Former Boston Red Sox player and current analyst and reporter for Comcast SportsNet New England, Lou Merloni, claimed last week that Sox management taught players how to use steroids during his tenure with the team.

 

"I'm in spring training, and I got an 8:30-9:00 meeting in the morning," said Merloni, 38, a native of Framingham, Massachusetts and graduate of Providence College who played five seasons on Yawkey Way as an infielder from 1998-2003.

 

"And I walk into that office, and this happened while I was with the Boston Red Sox before this last regime, I'm sitting in the meeting. There's a doctor up there and he's talking about steroids, and everyone was like 'Here we go, we're gonna sit here and get the whole thing—they're bad for you.' No. He spins it and says 'You know what, if you take steroids and sit on the couch all winter long, you can actually get stronger than someone who works out clean, if you're going to take steroids, one cycle won't hurt you, abusing steroids it will.'”

 

WEEI-AM’s “Big Show” co-host continued, “He sat there for one hour and told us how to properly use steroids while I'm with the Boston Red Sox, sitting there with the rest of the organization, and after this I said 'What the heck was that?' And everybody on the team was like 'What was that?' And the response we got was 'Well, we know guys are taking it, so we want to make sure they're taking it the right way'... Where did that come from? That didn't come from the Players Association."

 

“Sweet Lou’s” startling comments were made two days after long time Red Sox superstar Manny Ramirez was suspended 50 games for violating Major League Baseball’s Performance Enhancing Drugs policy.

 

Merloni’s candid account is yet another emphatic reminder that the Director of the Boston Red Sox, George Mitchell, conducted an unethical and biased investigation into the usage of steroids in professional baseball.

 

The one time United States Senator and Waylon Smithers clone, conveniently did not include one single player of note on the team he is employed by when he released the findings of his corrupt, 20-month investigation known as the “Mitchell Report” in December 2007.

 

Mitchell’s dishonorable examination concentrated primarily on disclosures made by former New York Yankees strength coach, Brian McNamee, and New York Mets bat boy and clubhouse worker of yesteryear, Kirk Radomski.

 

"You had two guys from New York doing all the talking in the Mitchell report,” observed Los Angeles Dodgers Manager Joe Torre. “That's why you have information on New York players."

 

It was irresponsible and negligent for Mitchell to focus the bulk of his energy and resources on the words of two informants when the league has positive test results that document that drug use was rampant in baseball and was not just a Big Apple epidemic.

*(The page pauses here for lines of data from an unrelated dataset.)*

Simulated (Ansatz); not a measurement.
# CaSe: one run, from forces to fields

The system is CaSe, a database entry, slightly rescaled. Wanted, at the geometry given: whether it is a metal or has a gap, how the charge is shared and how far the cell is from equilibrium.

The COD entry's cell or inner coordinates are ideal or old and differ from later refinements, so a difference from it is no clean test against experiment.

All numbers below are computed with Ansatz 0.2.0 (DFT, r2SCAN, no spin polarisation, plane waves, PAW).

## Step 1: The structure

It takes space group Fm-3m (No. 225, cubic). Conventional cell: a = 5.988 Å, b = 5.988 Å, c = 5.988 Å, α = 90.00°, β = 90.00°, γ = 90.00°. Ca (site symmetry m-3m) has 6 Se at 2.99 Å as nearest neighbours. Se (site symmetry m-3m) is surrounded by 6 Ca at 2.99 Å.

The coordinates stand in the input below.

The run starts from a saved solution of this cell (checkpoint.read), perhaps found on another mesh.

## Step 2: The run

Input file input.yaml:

Although Mitchell is clearly a conflicted snake, much of the onus must be placed on the Major League Baseball suits that put him in charge of a major drug investigation when it is evident that his allegiance to the Red Sox created a conflict of interest.

Performance enhancing drugs were not a problem that strictly ravaged the New York and Texas baseball communities.

 

The steroids epidemic was widespread, from San Diego to New England, for more than twenty years in the sport of baseball and it is a shame that one unqualified man had the audacity to make the public think otherwise for any length of time whatsoever.